A new artificial intelligence project from Microsoft aims to replace driving instructors during driving tests to ease the nerves of drivers.
Known as the HAMS project (Harnessing AutoMobiles for Safety), it is essentially a smartphone mounted to the windshield with the front camera focused on the driver and the rear camera focused on the road ahead and any driving obstacles to keep track of how the driving is doing.
“The goal is to monitor the state of the driver and how the vehicle is being driven in the context of a road environment that the vehicle is in. We believe that effective monitoring leading to actionable feedback is key to promoting road safety,” Microsoft said in its announcement of the project.
Instead of having a driving instructor seat in the passenger seat critiquing your every move, HAMS uses multiple sensors using features that the smartphone already has like a camera and an accelerometer at the same time. In this way, the phone can detect things like sharp braking, vehicle-to-vehicle distance, and driver distraction.
Microsoft said that the technology could benefit both driving instructors and drivers. HAMS would take the burden off of driving instructors to have to sit through and evaluate a new driver learning the ropes, and it would ease the nerves of a new driver having an instructor watch their every move.
So far, HAMS has only been tested for driver training purposes in India. It’s also been explored as a type of fleet management dashboard, where a supervisor could track the cause of safety-related incidents and manage their drivers.
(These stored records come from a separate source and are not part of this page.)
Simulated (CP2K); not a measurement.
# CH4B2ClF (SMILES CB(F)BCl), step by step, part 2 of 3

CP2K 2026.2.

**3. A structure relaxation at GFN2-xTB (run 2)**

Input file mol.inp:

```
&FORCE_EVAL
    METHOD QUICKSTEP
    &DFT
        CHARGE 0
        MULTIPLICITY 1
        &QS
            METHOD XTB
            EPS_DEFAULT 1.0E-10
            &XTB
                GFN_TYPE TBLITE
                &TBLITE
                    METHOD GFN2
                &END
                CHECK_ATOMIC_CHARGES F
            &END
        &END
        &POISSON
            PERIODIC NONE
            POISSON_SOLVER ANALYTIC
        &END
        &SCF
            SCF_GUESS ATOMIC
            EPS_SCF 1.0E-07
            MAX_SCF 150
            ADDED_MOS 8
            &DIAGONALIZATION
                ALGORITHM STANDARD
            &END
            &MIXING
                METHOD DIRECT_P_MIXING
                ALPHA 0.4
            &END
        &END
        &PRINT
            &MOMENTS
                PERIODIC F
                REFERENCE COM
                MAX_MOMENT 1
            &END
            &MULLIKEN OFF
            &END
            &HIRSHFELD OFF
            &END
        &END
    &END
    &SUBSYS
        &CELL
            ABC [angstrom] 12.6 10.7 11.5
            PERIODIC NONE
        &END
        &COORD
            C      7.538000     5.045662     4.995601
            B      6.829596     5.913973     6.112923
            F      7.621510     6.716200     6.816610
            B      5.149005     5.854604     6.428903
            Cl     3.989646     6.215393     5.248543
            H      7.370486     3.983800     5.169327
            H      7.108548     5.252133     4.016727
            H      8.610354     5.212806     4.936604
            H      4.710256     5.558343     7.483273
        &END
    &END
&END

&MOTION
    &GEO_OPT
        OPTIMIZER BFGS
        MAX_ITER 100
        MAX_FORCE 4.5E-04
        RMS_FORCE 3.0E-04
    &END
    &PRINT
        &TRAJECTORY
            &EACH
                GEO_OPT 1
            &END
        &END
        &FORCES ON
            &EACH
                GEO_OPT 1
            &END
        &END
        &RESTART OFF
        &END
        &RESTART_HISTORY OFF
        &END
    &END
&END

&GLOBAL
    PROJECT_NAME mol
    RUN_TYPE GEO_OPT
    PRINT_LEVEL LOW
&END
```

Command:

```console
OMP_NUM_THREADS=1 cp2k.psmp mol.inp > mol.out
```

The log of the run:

Digital Trends reached out to Microsoft to find out if/when the project plans to test in the United States and what Microsoft hopes to accomplish with the project in the U.S. in the future, and we’ll update this story once we hear back.
Car camera technology like that found in HAMS is becoming more and more advanced. There are cameras that eliminate blind spots, cameras that start recording at the detection of an impact, cameras that offer voice-activation functions, and even cameras that double as lane departure warning systems.